While the abuse of immigration systems is as old as national borders, there are creative new types of fraud (at least new to me) that pop up from time to time.
One of the typical frauds in foreign worker programs is that the worker is charged for fees that should be paid by the employer. Recently the school board in Prince George's County, Md., adjacent to Washington, D.C., was caught, as we recorded in a blog, doing exactly that to its overseas school teachers brought to this country under the H-1B program.
Plenty of private sector employers have been guilty of the same charge, with workers arriving at their new jobs, in the new country, deep in debt to exploitative middle-men.

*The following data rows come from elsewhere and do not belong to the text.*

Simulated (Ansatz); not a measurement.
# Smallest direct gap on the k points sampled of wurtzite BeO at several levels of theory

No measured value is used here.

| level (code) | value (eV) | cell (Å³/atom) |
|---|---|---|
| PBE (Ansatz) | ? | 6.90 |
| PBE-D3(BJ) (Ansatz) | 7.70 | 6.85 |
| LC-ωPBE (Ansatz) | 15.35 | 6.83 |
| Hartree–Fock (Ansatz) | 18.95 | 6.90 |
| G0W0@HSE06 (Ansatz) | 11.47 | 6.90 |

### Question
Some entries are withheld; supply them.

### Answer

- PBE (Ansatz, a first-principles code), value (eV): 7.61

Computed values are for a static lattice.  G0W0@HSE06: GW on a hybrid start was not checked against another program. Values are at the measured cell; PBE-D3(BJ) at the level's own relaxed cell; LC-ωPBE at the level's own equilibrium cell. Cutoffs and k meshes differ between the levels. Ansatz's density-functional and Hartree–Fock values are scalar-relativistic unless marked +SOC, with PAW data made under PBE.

This week's new wrinkle, the flip side of the above and also within a school system, emerged to embarrass another controversial user of the H-1B program, a subject of our CIS memorandum entitled "H1B = K-12 = ?; A First Look at the Implications of Foreign Teacher Recruitment".
The school system in this instance is affiliated with the Gulen Schools, a loose confederation of charter schools put together by some Turkish educators/entrepreneurs; such schools are funded by local boards of education, using money that 20 years ago went to public schools. The employer in question is Horizon Science Academies, an Ohio entity, that runs charter schools in several Ohio cities.
What Horizon had done that aroused the interest of state auditors was not so much bringing in foreign workers when unemployed American teachers are numerous, but rather paying immigration fees for families of the Turkish teachers imported by the charter schools. Paying fees for the teachers with tax funds, the auditors ruled, was OK, but not fees for their family members.
The auditors, according to a WEWS-TV news broadcast, demanded that some $13,000 in such fees be repaid and they were.
The broadcast, from the Cleveland station, apparently set in motion days later, according to a report in the Columbus Dispatch, a U.S. Labor Department investigation into the use of H-1B program in this connection. The department told the newspaper that it does not comment on whether or not it is doing an investigation.
The Dispatch copy desk, apparently not used to dealing with immigration stories, provided this headline:
Feds Question school's visa use / Federal funds used to pay for teachers' families
I suspect that they meant "tax funds" not "federal funds." The federal problem is probably the misuse of the visa system, not federal moneys.
The glacial progress of many immigration fraud investigations was, sadly, again demonstrated in this case. According to the Dispatch story the inappropriate fees were noted in local audits in 2001 and 2005; by 2007 the money had been repaid, but the DOL investigation did not begin until a full decade had passed.
What the Dispatch did not report, and CIS did in the Memorandum mentioned above, was that in FY 2010 Horizon obtained 71 H-1B visas for its Ohio schools from the Department of Labor, of which six were to teach Turkish at the high school level. CIS knows of no public high schools where that language is offered, and wonders if there is any genuine public demand for its teaching.
Perhaps the Department of Labor investigators will raise that question in the next few weeks; it would be helpful to know to what extent Turkish language classes are, in fact, offered, and, if offered, the size of the classes.
Perhaps Horizon has found in the loosely administered H-1B and charter school programs an opportunity to bring its friends and countrymen to this country at the expense of local taxpayers.
Unfortunately, the more basic question – why bring teachers from overseas when there are plenty of unemployed resident school teachers? – has been taken off the table by the Congress of the United States, because of the way it has shaped the H-1B program.